KSU won't pay 'secret agreement'

Kansas State filed suit Wednesday, asking the Riley (Kan.) District Court to declare a "secret agreement" that would provide $3.2 million in deferred payments to former head football coach Ron Prince invalid.

The school alleges in the suit that the contract was signed by former KSU athletic director Robert Krause with Prince without the knowledge of KSU president Jon Wefald.

If the contract is found valid, it would provide the money to Prince in payments of $800,000 in 2015, $800,000 in 2016 and $1.6 million in 2020.

Prince was fired last Nov. 5, four days after the Wildcats lost 52-21 at Kansas. The Wildcats finished the season by losing two and winning their final game with Prince, who elected to coach for the rest of the 5-7 season.

The contract extension had been approved before the season between Prince and Krause, who was reassigned from his job as athletic director in March to be the director of KSU's new academic research campus. Krause resigned from that job Wednesday at the request of Wefald, the school announced.

The school alleges that Prince's agent, Neil Cornrich, impermissibly negotiated the contract extension directly with Krause. KSU's nine-page suit alleges that under ethics rules Cornrich was required to obtain information from KSU lawyers before the negotiations could take place.

Interim KSU athletic director James Epps said he learned of the agreement last week.

"This deal was apparently constructed as a further supplement to the buyout provision contained in Prince's employment contract," Epps said in a prepared statement. "I do not know why any additional supplement was justified, or why Bob Krause concealed this agreement from everyone until it was inadvertently discovered last week.

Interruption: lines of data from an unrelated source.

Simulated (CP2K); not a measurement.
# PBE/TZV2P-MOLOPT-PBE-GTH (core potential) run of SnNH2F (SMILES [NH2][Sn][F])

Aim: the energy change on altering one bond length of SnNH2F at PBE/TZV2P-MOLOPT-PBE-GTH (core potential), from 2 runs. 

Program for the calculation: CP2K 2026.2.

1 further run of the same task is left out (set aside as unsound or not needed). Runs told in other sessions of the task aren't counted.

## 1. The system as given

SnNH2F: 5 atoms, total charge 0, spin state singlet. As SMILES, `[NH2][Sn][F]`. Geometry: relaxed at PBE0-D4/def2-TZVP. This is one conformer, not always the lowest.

"I don't believe the agreement is valid, and the athletics department will vigorously fight any attempt to enforce it."

According to a release issued by the school, Epps informed Wefald of the secret agreement as soon as he learned of it.

"I was shocked and saddened to find out about this agreement," Wefald said. "No one in central administration or athletics knew about this agreement. We all thought that the August 2008 press release accurately described Ron Prince's one-year contract extension and his salary increase from $750,000 to $1.1 million. We thought that any compensation he was owed was in that contract."

The details of the agreement weren't available to auditors who performed an exit analysis for the board of regents until after Wefald announced his retirement. The Manhattan Mercury reported Wednesday that KSU officials learned of the agreement while responding to routine informational requests in a lawsuit involving one of Prince's former assistant football coaches.

Wefald took responsibility for the hiring of Krause, who had never worked in an athletic director's position before taking the KSU job.

"This happened on my watch," said Wefald, who will be retiring as KSU president on June 30. "I appointed Bob Krause to be athletic director. He has been a longtime friend. I regret deeply and apologize that this happened while I was president."

Prince finished 17-20 in three seasons at KSU. It was the the second-shortest coaching tenure in Big 12 history behind the two seasons Dave Roberts coached at Baylor.

Prince's time at Kansas State was marked by a few notable highs. Prince upset highly ranked Texas teams in 2006 and 2007, using the victory in his first season as a springboard into the Texas Bowl. That was the most recent bowl appearance for the KSU program.

Before the 2008 season, Prince negotiated a five-year contract extension with the school that was retroactive to Jan. 1, 2008, and extended through Dec. 31, 2012. That contract provided a $1.2 million buyout.

After his firing at KSU, Prince resurfaced as special-teams coach at Virginia. Prince had been a member of Al Groh's staff for five years before taking the KSU job.

Former Kansas State coach Bill Snyder ended a three-season retirement to come back and replace Prince. Former Tennessee executive associate athletic director John Currie was introduced Monday as KSU's new athletic director.